Hathaway is sure there will be a state championship in the coming years.

Using football as an example, he mentioned on what was going on academically as well as athletically.

There are six (football) players that have drawn the attention of the United States Military Academy at West Point, he said. “That’s unheard of, in my mind, that we have kids capable of playing D-I football and have the academics at that level to basically play Ivy League football.” Beyond West Point, interest has been drawn in Blue Devils gridiron players from Ivy League schools.

The same applies to other sports, Hathaway said, mentioning Elyssa Roberts’ gymnastics scholarship to Kentucky.

Not everyone has to be world-beaters.

“Even if you don’t run fast, there’s a place on the ’T’ for you … find a place to plug in and do something great for the ’T’,” he said, be it math, robotics, bass fishing or any other activity.

Hathaway is looking at Tift County’s brand. Perfecting one is something he knows well.

Schley County is an old county, 162 years old. Schley County High School is not.

There was a high school at Ellaville — the original Schley County High — but it closed its doors in 1975, the first of a handful of joint county high school projects in Georgia. Schley combined with Marion and Webster counties for Tri-County High School.

Schley County is no longer part of Tri-County, having broken away in 2000 to recreate its high school. (Marion and Webster went back to having individual high schools in 2006.) When Hathaway went to the land of the Schley County Wildcats in 2014, he found an area still learning what exactly that meant.

“We developed a sense of pride in what it meant to be the ’SC’,” he said. One example is the building of Schley’s football program. Football did not exist in Schley until it became part of Tri. As a single county squad, Schley went from an 0-10 record in 2015 to 4-6, then 8-4, then to last year’s 9-3 and quarterfinals appearance.

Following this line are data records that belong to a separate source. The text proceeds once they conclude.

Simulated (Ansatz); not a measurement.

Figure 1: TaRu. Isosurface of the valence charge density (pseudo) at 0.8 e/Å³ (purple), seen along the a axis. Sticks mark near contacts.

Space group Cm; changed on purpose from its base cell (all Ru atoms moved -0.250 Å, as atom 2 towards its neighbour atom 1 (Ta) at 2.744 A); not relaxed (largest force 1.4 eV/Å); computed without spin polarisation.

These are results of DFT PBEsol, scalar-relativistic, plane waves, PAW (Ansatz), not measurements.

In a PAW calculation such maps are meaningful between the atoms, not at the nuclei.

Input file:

(One of the big reasons for that success is a lineman named Archer Hathaway. His 6’6” frame will be providing upfront protection for the Blue Devils this fall.)

One idea of Hathaway’s is already visible: colors.

“I want everything to look like it’s part of one thing,” he said.

There is a fresh coat of paint on the dugouts and pressbox at Devil Diamond. It matches the gray of the auxiliary gym. “We talked about being to match those colors and identify what Tift County’s gray is going to look like, what their blue is going to look like, what their white is going to look like.”

Tift’s hues have sometimes differed over the years. The blue, for example, began shifting from a royal blue shade to its present navy in the 1970s.

Hathaway said there are plans to repaint other facilities, including the football fieldhouse and softball facilities, to match the paints used for baseball.

Beyond painting, upgrades are happening in terms of the facilities themselves. Baseball is getting an enclosed, indoor batting cage. Such improvements he feels are necessary in achieving success.